UPDATE 5/31/13 @ 3:48 p.m.
FRANKFORT, Ky. (AP) -- A Kentucky man has admitted to secretly recording a private campaign meeting between Senate Republican Leader Mitch McConnell and his aides earlier this year.
Curtis Morrison of Louisville made the admission Friday in a first-person account posted on Salon.com, where he also said an assistant U.S. attorney has notified his attorney that a grand jury will consider bringing charges next Friday.
A spokeswoman said the U.S. attorney's office in Louisville would not comment. It was unclear who was representing Morrison. Morrison's phone had been disconnected, and he did not immediately respond to an email Friday.
Morrison, a former volunteer for the political group Progress Kentucky, also acknowledged in the story that he provided the recording to Mother Jones magazine.
On the recording, McConnell and his aides talked about opposition research into potential Democratic challengers.
The spot titled "How Dirty?" claims McConnell is President Barack Obama's "number one target" and that "liberals will do anything to beat McConnell."
The ad cites the secret recording, which sparked an FBI investigation last week and is tied to the fringe group Progress Kentucky. It also cites Progress Kentucky's tweet in February that referenced the Asian heritage of McConnell's wife, for which the group later apologized.
McConnell's spot points to another ad, made by the liberal group Americans United for Change, which claims McConnell is aligned with al-Qaeda because he opposes background checks for gun buyers.
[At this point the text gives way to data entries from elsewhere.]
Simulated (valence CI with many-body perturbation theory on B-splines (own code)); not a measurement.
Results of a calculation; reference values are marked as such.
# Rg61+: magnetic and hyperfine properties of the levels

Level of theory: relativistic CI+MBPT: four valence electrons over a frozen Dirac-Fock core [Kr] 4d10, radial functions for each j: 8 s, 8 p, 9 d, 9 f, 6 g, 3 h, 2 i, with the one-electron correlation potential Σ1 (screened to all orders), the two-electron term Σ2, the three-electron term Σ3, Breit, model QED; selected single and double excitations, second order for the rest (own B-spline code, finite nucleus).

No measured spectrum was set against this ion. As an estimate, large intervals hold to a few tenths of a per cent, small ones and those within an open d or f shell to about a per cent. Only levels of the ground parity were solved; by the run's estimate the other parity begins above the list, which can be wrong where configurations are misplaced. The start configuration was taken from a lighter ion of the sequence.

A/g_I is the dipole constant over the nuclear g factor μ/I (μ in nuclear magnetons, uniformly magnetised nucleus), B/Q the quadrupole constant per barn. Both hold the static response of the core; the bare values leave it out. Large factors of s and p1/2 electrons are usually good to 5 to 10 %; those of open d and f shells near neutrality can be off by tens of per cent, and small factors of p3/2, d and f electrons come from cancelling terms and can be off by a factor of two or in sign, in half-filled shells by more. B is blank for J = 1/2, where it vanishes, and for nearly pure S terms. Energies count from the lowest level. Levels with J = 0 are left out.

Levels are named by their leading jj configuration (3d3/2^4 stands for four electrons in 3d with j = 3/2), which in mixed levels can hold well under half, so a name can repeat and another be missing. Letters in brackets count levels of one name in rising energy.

McConnell campaign manager Jesse Benton said Tuesday his staff is working with the FBI because of what he called "Watergate-style tactics" to bug the office.
Mother Jones magazine published the recording of the February meeting in which McConnell aides were discussing research into potential Democratic challengers, including actress Ashley Judd, who later decided not to run. Aides talked on the recording about Judd's political positions, religious beliefs and mental health.
Benton said a recording device had been placed in McConnell's office without consent.
The FBI confirmed that it was contacted by McConnell's office and was looking into the matter. The magazine's Washington bureau chief, David Corn, said in a statement that the magazine wasn't involved in making the tape but understood it wasn't the result of any bugging operation.